Terry Childs faces five-year prison sentence for locking out city bosses from network

Dark Reading Staff, Dark Reading

April 29, 2010

3 Min Read

In a bizarre case that put the spotlight on the perils of unmonitored IT administrative rights, former City of San Francisco network engineer Terry Childs was found guilty yesterday of felony computer-tampering charges after locking out city administrators from the network by controlling the passwords.

Childs, 45, faces a five-year sentence in state prison, according to reports, in part due to the $200,000 price tag the jury concluded he cost the city for refusing to give up the passwords. But he is reportedly expected to get credit for time served, which is nearly two years since his July 2008 arrest. Childs will be sentenced on June 14.

About a week after his arrest, Childs finally gave up his passwords after changing all of the city's network passwords so only he could access the network -- which contains email, payroll, law enforcement, and inmate booking files, apps, and data. He did so after learning he was going to be laid off from his job of 10 years with the city.

Prosecutors in the case said Childs took the unusual action of locking out his supervisors from the network because he was upset about their questioning his security clearance after learning he had a previous robbery conviction on his record.
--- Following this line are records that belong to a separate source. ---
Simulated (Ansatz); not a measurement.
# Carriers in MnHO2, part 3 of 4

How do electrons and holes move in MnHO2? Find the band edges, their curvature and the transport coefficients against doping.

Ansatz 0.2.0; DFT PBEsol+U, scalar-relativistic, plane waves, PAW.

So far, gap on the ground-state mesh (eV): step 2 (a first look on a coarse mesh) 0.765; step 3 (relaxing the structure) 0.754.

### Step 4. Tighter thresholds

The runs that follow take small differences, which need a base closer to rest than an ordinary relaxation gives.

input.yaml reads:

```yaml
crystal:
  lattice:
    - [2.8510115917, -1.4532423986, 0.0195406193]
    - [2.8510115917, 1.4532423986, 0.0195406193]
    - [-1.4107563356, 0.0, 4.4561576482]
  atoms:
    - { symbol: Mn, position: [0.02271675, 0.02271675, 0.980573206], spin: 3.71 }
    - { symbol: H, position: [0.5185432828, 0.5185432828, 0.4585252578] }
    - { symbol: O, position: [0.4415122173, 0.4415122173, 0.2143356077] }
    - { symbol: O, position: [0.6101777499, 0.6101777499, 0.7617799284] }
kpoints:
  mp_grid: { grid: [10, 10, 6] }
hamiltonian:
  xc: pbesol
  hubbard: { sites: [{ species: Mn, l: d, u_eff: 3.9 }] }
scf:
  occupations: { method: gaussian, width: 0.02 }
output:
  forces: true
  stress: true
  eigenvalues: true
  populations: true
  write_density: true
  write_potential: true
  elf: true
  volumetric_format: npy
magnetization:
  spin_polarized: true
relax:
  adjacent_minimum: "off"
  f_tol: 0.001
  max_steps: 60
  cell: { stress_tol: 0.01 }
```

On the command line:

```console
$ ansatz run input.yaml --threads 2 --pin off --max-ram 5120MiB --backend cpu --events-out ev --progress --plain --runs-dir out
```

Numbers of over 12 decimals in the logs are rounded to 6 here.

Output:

Childs' attorney says his client wouldn't surrender the passwords initially because his bosses asked for them over an unsecured phone line. "All they had to do was ask him (for the passwords) in a secure and professional way, consistent with policy and standards," the defense attorney told the jury, according to an SFGate.com report.

Experts say both Childs and the city made mistakes. "Whether you view Terry Childs as an IT folk hero, egomaniac, disgruntled employee, or all of the above, we're forced to ask whether the crime fits the punishment. I have little sympathy for any of the players in this drama, but it would be a mistake to view Childs as a cybercriminal," says Michael Maloof, CTO for TriGeo Network Security.

While Childs' insubordination was grounds for his termination, he didn't demand a ransom or interrupt city services, Maloof notes. "It was not an act of domestic terrorism or grand theft, but the lack of self-interest doesn't absolve him of responsibility. He may ultimately be applauded as the city's lone network infrastructure defender, or pitied as paranoid and delusional, and the truth is probably somewhere in the middle," he says.

Richi Jennings, an independent security analyst, says the City of San Francisco's management failed in allowing one employee to "own the keys to the kingdom" and for not understanding the technology to begin with. "Childs is widely seen as a hero for doing more with less, but that becomes part of the problem because he sees it as his baby and gets protective," Jennings says.

The prosecutor said in the trial that Childs had basically sabotaged some network equipment: "So that if they were rebooted, they'd lose their configuration," Jennings says.